Everything You Wanted To Know About Stopping Distances But Were Afraid To Ask

The distance it takes to stop a vehicle depends on a number of factors. AA Roadwatch’s Esther O’Moore Donohoe explains…

You’ve probably heard us say ‘make sure you increase your braking distance’ in our Roadwatch traffic reports whenever there are slippery road conditions. If you’re the type of person who has said to yourself ‘by how much should I increase my braking distance? How long does it take to stop? What’s a tracker mortgage?’ Well you are in luck, because we’re going to break/brake it all down in this blog post.

BE COOL AND FOLLOW THE TWO SECOND RULE

In the Rules Of The Road handbook, it is advised that drivers make sure they are at least two seconds behind the vehicle in front of them. They even have a little test you can use to gauge this. If you’re driving on a dry road, choose a fixed point ahead, such as a street light. When the vehicle in front passes that point, say out loud, ‘only a fool breaks the two-second rule’. Not only will you wow any passengers in the vehicle with this catchy rhyme, but it will also help you work out if you’ve enough distance between you and the vehicle ahead. If you have already passed your chosen point by the time you get to the end of the sentence, you are driving too close to the vehicle in front and need to pull back.

If the road is wet, you have to double this distance, i.e. repeat ’only a fool breaks the two-second rule’ twice. When driving in snowy, foggy or icy conditions, say ‘only a fool breaks the two-second rule’ four or five times. That’s because it takes longer to come to a complete stop when roads are wet or icy. You should always adjust your driving style to match the conditions; bear in mind that hailstones in particular can change driving conditions very suddenly.

The distance it takes you to fully stop might surprise you: if you are driving on a dry road surface at 50kmph, it will take you 25m to stop, which is just over the length of two double decker buses. At 120kmph in wet conditions, you’ll have travelled 169m by the time you come to a complete stop: that’s about the length of 17 buses.

OTHER FACTORS THAT AFFECT STOPPING DISTANCE

It’s not as simple as seeing a hazard ahead and applying your brakes, however. There are a number of factors that affect stopping distance.

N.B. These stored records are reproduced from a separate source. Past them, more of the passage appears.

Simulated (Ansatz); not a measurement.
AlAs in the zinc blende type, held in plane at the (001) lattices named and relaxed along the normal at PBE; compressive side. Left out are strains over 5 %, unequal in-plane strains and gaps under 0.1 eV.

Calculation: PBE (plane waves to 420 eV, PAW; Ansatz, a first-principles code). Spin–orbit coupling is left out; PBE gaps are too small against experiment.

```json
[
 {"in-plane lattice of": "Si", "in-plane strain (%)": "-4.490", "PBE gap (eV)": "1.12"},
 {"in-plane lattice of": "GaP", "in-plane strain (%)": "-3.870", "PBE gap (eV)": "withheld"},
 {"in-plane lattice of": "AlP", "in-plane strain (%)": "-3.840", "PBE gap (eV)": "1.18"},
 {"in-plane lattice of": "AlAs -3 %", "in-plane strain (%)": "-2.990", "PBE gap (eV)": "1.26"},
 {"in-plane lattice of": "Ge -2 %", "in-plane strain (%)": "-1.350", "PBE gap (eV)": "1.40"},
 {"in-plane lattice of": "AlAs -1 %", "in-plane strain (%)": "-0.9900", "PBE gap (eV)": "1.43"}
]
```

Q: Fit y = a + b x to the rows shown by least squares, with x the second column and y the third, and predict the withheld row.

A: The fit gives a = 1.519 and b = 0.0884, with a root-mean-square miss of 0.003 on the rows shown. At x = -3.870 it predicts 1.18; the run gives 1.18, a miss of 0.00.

Perception and reaction time

According to the RSA, the length of time it takes us to perceive a hazard and then realise it’s a hazard that we need to do something about, can take anywhere between 0.5 and 0.25 of a second. You then need to consider your reaction time which is how quickly we can take action in relation to the hazard ahead. The amount of time it takes from taking your foot off the accelerator to press the brake pedal can range from 0.25 to 1.5 seconds.

Keep in mind too, that both your reaction and perception times can be affected by things like tiredness, poor concentration and drugs and alcohol. To dazzle you with more facts and figures: ‘A perception and reaction time of four seconds at 100kmh means a car travels 110 metres before the brakes are applied’. This is longer than the height of Big Ben in London.

Your vehicle’s capacity to react and brake

But wait, there’s more. Aside from the human element, you also have to consider the condition of the vehicle you are driving. Every vehicle takes time to react once the brake pedal has been tapped. This will depend on its condition, especially the condition of the braking system.

The final thing to bear in mind is the braking capability of your vehicle which relies on things like brakes, the tread and grip of your tyres, the road surface, brakes, the weight of the vehicle and the vehicle’s suspension. You can check the tread of your tyres by placing a €1 coin in the grooves – if you can see the gold rim they might need replacing!